In order to maintain consistency between applications of glaze, potters often use two measurements: Specific Gravity and Viscosity.
For more information about measuring viscosity, see:
Measuring Specific Gravity
There are two ways that potters determine the specific gravity (s.g.) (relative density) of their glazes and slips, by weight and hydrometer readings.

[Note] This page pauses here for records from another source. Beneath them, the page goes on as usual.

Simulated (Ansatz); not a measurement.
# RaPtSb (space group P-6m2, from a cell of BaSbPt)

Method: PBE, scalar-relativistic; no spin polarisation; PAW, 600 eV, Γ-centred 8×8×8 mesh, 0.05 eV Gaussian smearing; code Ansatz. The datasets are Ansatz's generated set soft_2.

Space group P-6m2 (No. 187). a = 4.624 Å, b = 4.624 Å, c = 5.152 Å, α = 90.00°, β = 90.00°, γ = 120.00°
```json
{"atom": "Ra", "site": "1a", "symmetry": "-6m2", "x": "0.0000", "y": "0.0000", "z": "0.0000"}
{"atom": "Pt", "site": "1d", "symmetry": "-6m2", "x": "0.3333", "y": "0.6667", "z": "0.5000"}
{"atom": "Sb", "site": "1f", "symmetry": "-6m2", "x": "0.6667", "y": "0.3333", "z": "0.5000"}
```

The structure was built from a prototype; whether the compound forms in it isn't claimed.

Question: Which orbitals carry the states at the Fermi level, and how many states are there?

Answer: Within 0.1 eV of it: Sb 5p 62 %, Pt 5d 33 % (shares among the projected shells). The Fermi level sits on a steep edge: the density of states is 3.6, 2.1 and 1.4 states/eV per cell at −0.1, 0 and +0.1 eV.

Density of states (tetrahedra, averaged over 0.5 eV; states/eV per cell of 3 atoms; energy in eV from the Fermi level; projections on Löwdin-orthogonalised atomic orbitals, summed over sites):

Measuring Specific Gravity by Weight (Recommended)
Vince Pitelka on Clayart:
My preference is to measure density by weight as compared to water, because that’s what specific gravity is – a measure of the density of a liquid in comparison to water. For this you need a sturdy cup of twelve to sixteen ounces capacity with an absolutely level rim and no dips, high spots, or pour spouts in the rim, and with a diameter less than its height. An aluminum or stainless steel tumbler works well and will last forever, but any sturdy metal or plastic container that meets these requirements will work, or even a glass or ceramic container as long as it has a sharp inside edge at the rim. The size doesn’t really matter as long as it is at least twelve ounces. A smaller cup and/or a large diameter rim proportionally increase the likelihood of error.
Place the cup on the gram scale and zero the weight with the tare beam, or if your scale does not have a tare function, weigh the cup and record the weight on the outside of the cup with a permanent marker and also in your notebook. Leave the cup on the scale platform and carefully fill it with water from a pitcher or measuring cup until the top of the meniscus is right at the rim. The meniscus is the curve in the surface of a fluid right where it meets the wall of its container, and it is important to make sure that the meniscus comes right up to the exact rim. That’s why having a dedicated weighing container with a fairly sharp edge at the rim is critical. Weigh the container full of water and record the weight on the outside of the container with permanent marker (and in your notebook), or if you do not have the tare function subtract the weight of the container and then record the weight of the water.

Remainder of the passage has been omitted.